The Perl Toolchain Summit needs more sponsors. If your company depends on Perl, please support this very important event.

=pod

=head1 NAME

XML::QL - An XML query language

=head1 VERSION

0.07

=head1 SYNOPSIS

$ql = 'WHERE
         <head>$head</head>
       ORDER-BY
         $head
       IN
         "file:REC-xml-19980210.xml"
       CONSTRUCT
         $head';

print XML::QL->query($sql);

=head1 DESCRIPTION

This module is an early implementation of a note published by the W3C called
"XML-QL: A Query Language for XML". XML-QL allows the user to query an XML
document much like a database, and describe a construct for output. Currently
this module only offers partial functionality as described in the specification,
and even some of that has been changed for ease of use. This documentation
will describe the fuctionality of this module as well as differences from the
XML-QL specification.

=head1 METHODS

=over 4

=item query( "query" )

This is the only method required to use this module. This one method allows
the user to pass a valid XML-QL query to the module, and the return value is
the output.

=back

=head1 XML-QL: The Query Language

The basic syntax consists of two parts, a WHERE clause to describe the data
to search for, and a CONSTRUCT clause to describe how to return the data that
is found.

=over 4

=item WHERE

WHERE XML-searchstring [ORDER-BY variable [DESCENDING] [, variable [DESCENDING]] ] IN 'filename'

The WHERE clause can be separated into several parts. The first is the search string,
the second is an optional ORDER-BY clause much like ORDER BY in SQL, and last is
the required XML document file name. Each of these parts is described below.

=over 4

=item XML-searchstring

The search string MUST be a valid XML snippet. This is one are where this module
differs from the specification. It has been implemented in this way so that the
search string may be parsed by the XML::Parser module.

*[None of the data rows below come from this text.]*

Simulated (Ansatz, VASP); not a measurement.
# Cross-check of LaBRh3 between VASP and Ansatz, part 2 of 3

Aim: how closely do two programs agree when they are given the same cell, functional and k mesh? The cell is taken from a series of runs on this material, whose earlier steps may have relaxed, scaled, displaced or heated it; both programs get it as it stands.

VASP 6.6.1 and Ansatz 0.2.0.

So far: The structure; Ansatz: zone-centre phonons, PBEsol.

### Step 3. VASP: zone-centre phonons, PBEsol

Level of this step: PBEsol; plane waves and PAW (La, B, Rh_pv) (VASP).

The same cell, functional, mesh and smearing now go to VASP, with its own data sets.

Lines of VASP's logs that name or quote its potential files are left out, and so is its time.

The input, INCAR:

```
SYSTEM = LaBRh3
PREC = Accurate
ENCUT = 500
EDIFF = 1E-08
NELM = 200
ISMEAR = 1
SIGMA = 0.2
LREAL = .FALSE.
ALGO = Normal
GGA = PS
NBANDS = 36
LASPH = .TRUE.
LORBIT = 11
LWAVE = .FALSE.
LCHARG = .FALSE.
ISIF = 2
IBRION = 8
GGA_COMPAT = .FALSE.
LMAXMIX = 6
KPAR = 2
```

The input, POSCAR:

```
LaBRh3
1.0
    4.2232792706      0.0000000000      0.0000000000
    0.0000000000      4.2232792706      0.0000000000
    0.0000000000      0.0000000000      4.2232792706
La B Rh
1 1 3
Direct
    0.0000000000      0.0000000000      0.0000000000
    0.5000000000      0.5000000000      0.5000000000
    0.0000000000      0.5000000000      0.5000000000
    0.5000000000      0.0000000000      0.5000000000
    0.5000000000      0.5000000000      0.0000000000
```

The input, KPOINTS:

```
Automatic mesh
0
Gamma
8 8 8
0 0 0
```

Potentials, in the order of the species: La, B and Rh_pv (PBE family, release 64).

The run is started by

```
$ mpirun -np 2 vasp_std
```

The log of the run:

The first step in building a query is to list the tags to search for in the document.
For example, consider the following search string:

	<BOOK>
		<AUTHOR></AUTHOR>
	</BOOK>

This search string will search for the AUTHOR tag nested within a BOOK tag. Note
however that no information has been selected for retrieval. In the following
example, we actually grab some information:

	<BOOK>
		<AUTHOR>$author</AUTHOR>
	</BOOK>

The variable name $author will grab the information that it finds withing this tag,
and makes this information avalable to us for use in the CONSTRUCT section of the
query. You will notice that variable names start with a dollar sign ($), as this
is called for by the specification.  In Perl, this means that if the query is enclosed
in double quotes, this dollar sign must be escaped.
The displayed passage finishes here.